There were many varieties of Socialism, ranged from the English Fabians, through the International Workingmen’s Association to Lenin, who believed that the Socialist Utopia would be, must be, brought in by violence.  It is arguable that Lenin was the inventor of terror as an effective political weapon.   We know the rest of that story, which is mentioned here as background for the unusual cultural development of Russia during the last half century of the Tsars.   Begin with Alexander Pushkin, the Russian Shakespeare, who paved the way for Anton Chekhov, Nikolai Gogol, Ivan Turgenev, Leo Tolstoy, and Fyodor Dostoyevsky. It is improbable that you can take a degree in literature without reading Chekhov and certainly Dostoyevsky’s Crime and Punishment and Brothers Karamazov.  And we might ask with good purpose just how American and Western European symphonies generally would be able to fill the hall without Tchaikovsky, Rachmaninoff, Scriabin, Prokovief, Stravinsky, and Shostakovich.  And in philosophy there is Nicolai Berdyaev, Vladimir Soloviev, and  Solzhenitsyn.   These have tended to reprobate Soviet Communism while at the same time pointing out the spiritual weaknesses in western capitalism.                       

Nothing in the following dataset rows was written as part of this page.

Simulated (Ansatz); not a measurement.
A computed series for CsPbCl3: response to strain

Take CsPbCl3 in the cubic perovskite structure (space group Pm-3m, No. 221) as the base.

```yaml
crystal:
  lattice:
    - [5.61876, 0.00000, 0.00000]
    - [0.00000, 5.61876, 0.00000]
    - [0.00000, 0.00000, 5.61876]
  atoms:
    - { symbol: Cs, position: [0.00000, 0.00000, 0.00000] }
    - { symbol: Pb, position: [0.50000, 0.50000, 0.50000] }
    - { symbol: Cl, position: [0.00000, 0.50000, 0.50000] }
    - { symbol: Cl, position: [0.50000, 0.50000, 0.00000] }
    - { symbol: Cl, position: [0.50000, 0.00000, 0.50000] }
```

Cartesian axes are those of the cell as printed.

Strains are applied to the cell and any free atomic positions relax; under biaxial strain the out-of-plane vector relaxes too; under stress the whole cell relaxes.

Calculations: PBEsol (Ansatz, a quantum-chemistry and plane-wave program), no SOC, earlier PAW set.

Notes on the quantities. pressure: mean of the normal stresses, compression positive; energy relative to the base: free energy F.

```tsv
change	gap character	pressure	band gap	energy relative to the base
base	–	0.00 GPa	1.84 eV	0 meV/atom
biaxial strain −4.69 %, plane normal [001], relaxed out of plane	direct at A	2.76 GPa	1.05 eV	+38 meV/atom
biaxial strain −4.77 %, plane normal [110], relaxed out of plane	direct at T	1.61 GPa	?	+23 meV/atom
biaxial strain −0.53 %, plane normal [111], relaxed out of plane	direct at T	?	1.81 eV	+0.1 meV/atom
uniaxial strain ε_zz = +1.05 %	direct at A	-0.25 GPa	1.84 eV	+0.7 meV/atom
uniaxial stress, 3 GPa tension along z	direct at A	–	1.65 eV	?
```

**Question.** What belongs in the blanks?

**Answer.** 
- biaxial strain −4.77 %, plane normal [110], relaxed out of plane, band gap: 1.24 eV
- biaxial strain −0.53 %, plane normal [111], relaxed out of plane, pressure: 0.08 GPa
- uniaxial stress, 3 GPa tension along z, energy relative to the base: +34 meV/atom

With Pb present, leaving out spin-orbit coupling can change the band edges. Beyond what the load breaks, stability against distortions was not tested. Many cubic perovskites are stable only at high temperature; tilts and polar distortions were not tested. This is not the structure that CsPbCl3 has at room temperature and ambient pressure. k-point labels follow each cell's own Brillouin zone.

Several of these were born in the twentieth century, but as a group they are the product of or were influenced by this period of cultural failure and revolution.   One is reminded of the commonplace about Switzerland:  five hundred years of peace and only the cuckoo clock.    It also brings to mind a favorite theory, that great artistic and literary achievement are more likely to occur when the tectonic plates of culture are moving.   But this may be specific to the nineteenth/twentieth century period and may simply mean that revolutionary destruction brings out the best in those who possess poetic vision.              

FF

The Fleming Foundation

5 Responses

  1. andrei navrozov says:

    Much to agree with here, but one small though important cavil. “[I]n September [1943], needing every resource of national energy that could be found, Stalin reversed his anti-religious policy, made a concordat with the Patriarch, released the clergy from prison and opened churches.” Never since his enthronement in 1928 did Stalin have an “anti-religious policy.” Quite the contrary. But the crucial point here is that the “concordat” was not made in 1941, when Stalin really needed “every resource of national energy”; nor in 1942, when he needed it almost as badly; nor in the first half of 1943. It was made on the day of Italy’s surrender and well after the Soviet victory at Stalingrad, in other words, once the tide had been seen to have turned. Stalin, in short, called on the Church not in a moment of weakness, but the moment he began to contemplate the post-war order in Russia, which by then had long been purged of all vestiges of atheist Bolshevism. When he turned 70 in 1948, all 20.000 churches he had opened in 1943-1948 resounded with praise for his “acts” (deyaniya, or apostolic deeds). It is said that he entertained the notion of having himself crowned tsar by the Patriarch on turning 75 in December 1953, but as he died in March this never happened. It may yet happen with Putin.

  2. Avatar photo Thomas Fleming says:

    E con cio?

  3. andrei navrozov says:

    Tom, they now have a totalitarian regime with a democracy simulacrum for a smokescreen, but too many people in the world can see through it.

    A monarchy simulacrum (properly festooned with “national peculiarities,” “old customs,” and the like) would be perfectly opaque, just the thing needed to cover up the big black hole in the middle.

  4. Avatar photo Thomas Fleming says:

    Business as usual, though we do it so effectively in the States that very few people see through the smoke screen. The big bad Russian wolf is not so terrifying when the three little pigs have enslaved the other pigs, subjugated the farm and forest, and are planning to serve grilled wolf at their next July 4th celebration.

  5. Konstantin Solodov says:

    Russia as monarchy simulacrum (the model of Stalin) versus Russia as a part of world federation of soviet republics (the model of Trotsky and its reincarnation as a democracy simulacrum) will be in unavoidable conflict with west left-liberal empire. The “national peculiarities,” “old customs”, etc are absolutely unacceptable.

    Would be a monarchy simulacrum perfectly opaque? It’s not more complicated than to see that a democracy is a simulacrum, if there is a wish to see.

    It is interesting to see a flirt with the rights especially with Roger Scruton. The answer was “Institutionalised paranoia did not disappear with the collapse of communism”.